Business Compliance Obligations

CPRA imposes significant new obligations on covered businesses:

  • Data minimization: Businesses must limit collection of personal information to what is reasonably necessary and proportionate for the purposes disclosed.
  • Purpose limitation: Businesses cannot use personal information for purposes incompatible with disclosed purposes without additional consumer consent.
  • Storage limitation: Retention of personal information must be limited to what is reasonably necessary for disclosed purposes, with retention periods disclosed in privacy policies.
  • Contractor requirements: New category of "contractor" with specific contractual obligations beyond existing service provider requirements.
  • Risk assessments: Businesses conducting high-risk processing must conduct cybersecurity audits and risk assessments.

California Privacy Protection Agency

CPRA established a new dedicated enforcement agency:

  • Agency structure: The CPPA is governed by a five-member board with rulemaking, interpretive, and enforcement authority.
  • Enforcement powers: The CPPA can investigate violations, issue subpoenas, conduct hearings, and impose administrative fines up to $7,500 per intentional violation.
  • Rulemaking authority: The agency has broad authority to issue regulations implementing CPRA requirements.
  • Transfer from AG: Primary enforcement authority transferred from the California Attorney General to the CPPA.

Regulatory Development

The CPPA has been developing implementing regulations:

  • Initial regulations: First set of regulations finalized addressing consumer rights, business obligations, and enforcement procedures.
  • Ongoing rulemaking: Additional regulations expected addressing cybersecurity audits, risk assessments, and automated decision-making.
  • Industry guidance: CPPA providing guidance on compliance questions through FAQs and opinion letters.
  • Enforcement priorities: Agency has signaled focus on consumer-facing compliance including notice and opt-out mechanisms.
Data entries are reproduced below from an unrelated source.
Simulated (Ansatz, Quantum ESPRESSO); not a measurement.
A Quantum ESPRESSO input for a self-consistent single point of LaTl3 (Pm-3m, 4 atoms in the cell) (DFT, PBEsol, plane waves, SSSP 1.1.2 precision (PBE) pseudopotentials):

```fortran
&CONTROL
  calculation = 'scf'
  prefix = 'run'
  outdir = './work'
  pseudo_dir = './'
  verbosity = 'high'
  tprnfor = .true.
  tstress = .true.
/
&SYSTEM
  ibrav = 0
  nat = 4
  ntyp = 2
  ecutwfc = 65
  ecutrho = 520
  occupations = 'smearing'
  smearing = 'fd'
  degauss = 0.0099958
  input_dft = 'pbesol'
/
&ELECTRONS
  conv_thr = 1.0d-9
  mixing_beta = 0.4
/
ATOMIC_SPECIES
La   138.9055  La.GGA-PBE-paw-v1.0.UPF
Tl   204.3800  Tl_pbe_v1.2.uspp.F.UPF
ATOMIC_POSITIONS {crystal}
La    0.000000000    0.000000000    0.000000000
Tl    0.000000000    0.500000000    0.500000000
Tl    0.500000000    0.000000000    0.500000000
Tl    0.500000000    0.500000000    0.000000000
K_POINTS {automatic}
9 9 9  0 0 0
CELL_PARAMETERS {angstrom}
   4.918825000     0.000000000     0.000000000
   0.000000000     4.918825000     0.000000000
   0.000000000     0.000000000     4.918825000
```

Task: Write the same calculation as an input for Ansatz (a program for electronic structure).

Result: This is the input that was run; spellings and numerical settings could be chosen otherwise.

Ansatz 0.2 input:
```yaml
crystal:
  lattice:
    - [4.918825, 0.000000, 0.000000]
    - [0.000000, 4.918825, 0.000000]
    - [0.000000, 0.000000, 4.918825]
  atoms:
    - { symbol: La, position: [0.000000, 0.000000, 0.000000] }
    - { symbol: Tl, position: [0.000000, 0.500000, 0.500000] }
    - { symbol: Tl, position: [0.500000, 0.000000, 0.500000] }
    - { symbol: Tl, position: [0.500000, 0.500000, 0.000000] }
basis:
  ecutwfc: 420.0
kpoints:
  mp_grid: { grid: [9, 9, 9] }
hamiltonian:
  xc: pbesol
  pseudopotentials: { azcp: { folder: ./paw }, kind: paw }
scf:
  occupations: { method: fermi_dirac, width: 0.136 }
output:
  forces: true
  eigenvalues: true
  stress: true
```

Service Provider and Contractor Contracts

CPRA requires updated contracts with data processors:

  • Contractual requirements: Contracts must specify purposes for processing, prohibit unauthorized use or disclosure, and require deletion upon request.
  • Contractor category: New "contractor" classification for entities receiving personal information under written contracts meeting specific requirements.
  • Due diligence: Businesses must conduct due diligence on service providers and contractors and take reasonable steps to ensure contract compliance.
  • Audit rights: Contracts should include rights to audit service provider and contractor compliance.

Privacy Notice Updates

Businesses must update privacy notices to address CPRA requirements:

  • Disclose categories of sensitive personal information collected and purposes for collection
  • Specify retention periods for each category of personal information
  • Describe consumer rights including new correction and sensitive data limitation rights
  • Provide required opt-out links for sale/sharing and sensitive data use limitation
  • Disclose whether personal information is used for automated decision-making

Cross-Context Behavioral Advertising

CPRA specifically addresses tracking and advertising practices:

  • Sharing definition: "Sharing" for cross-context behavioral advertising is separately defined from "selling" personal information.
  • Opt-out requirement: Businesses must honor opt-out requests for both selling and sharing personal information.
  • Global Privacy Control: Businesses must treat Global Privacy Control signals as valid opt-out requests.
  • Advertising implications: Many common digital advertising practices now require opt-out mechanisms.

Compliance Priorities

If you are affected, focus on the following compliance activities:

  • Update privacy notices to include CPRA-required disclosures
  • Implement consumer request intake processes for new rights
  • Review and update service provider and contractor contracts
  • Establish sensitive personal information handling procedures
  • Implement data retention schedules and deletion procedures
  • Deploy Global Privacy Control recognition mechanisms

Wrapping up

The California Privacy Rights Act represents the most significant expansion of U.S. consumer privacy rights since CCPA's original enactment. Businesses subject to CPRA must implement full compliance programs addressing new rights, improved obligations, and dedicated enforcement by the California Privacy Protection Agency. The law's influence extends nationally as organizations often apply California standards across their operations to simplify compliance.

Continue in the Data Strategy pillar

Return to the hub for curated research and deep-dive guides.

Visit pillar hub

Latest guides

Coverage intelligence

Published
Coverage pillar
Data Strategy
Source credibility
71/100 — medium confidence
Topics
Privacy · Data Governance · Consumer Rights
Sources cited
2 sources (iso.org, iapp.org)
Reading time
5 min

Documentation

  1. Industry Standards and Best Practices — International Organization for Standardization
  2. IAPP Privacy Law Resources
  • Privacy
  • Data Governance
  • Consumer Rights
Back to curated briefings

Comments

Community

We publish only high-quality, respectful contributions. Every submission is reviewed for clarity, sourcing, and safety before it appears here.

    Share your perspective

    Submissions showing "Awaiting moderation" are in review. Spam, low-effort posts, or unverifiable claims will be rejected. We verify submissions with the email you provide, and we never publish or sell that address.

    Verification

    Complete the CAPTCHA to submit.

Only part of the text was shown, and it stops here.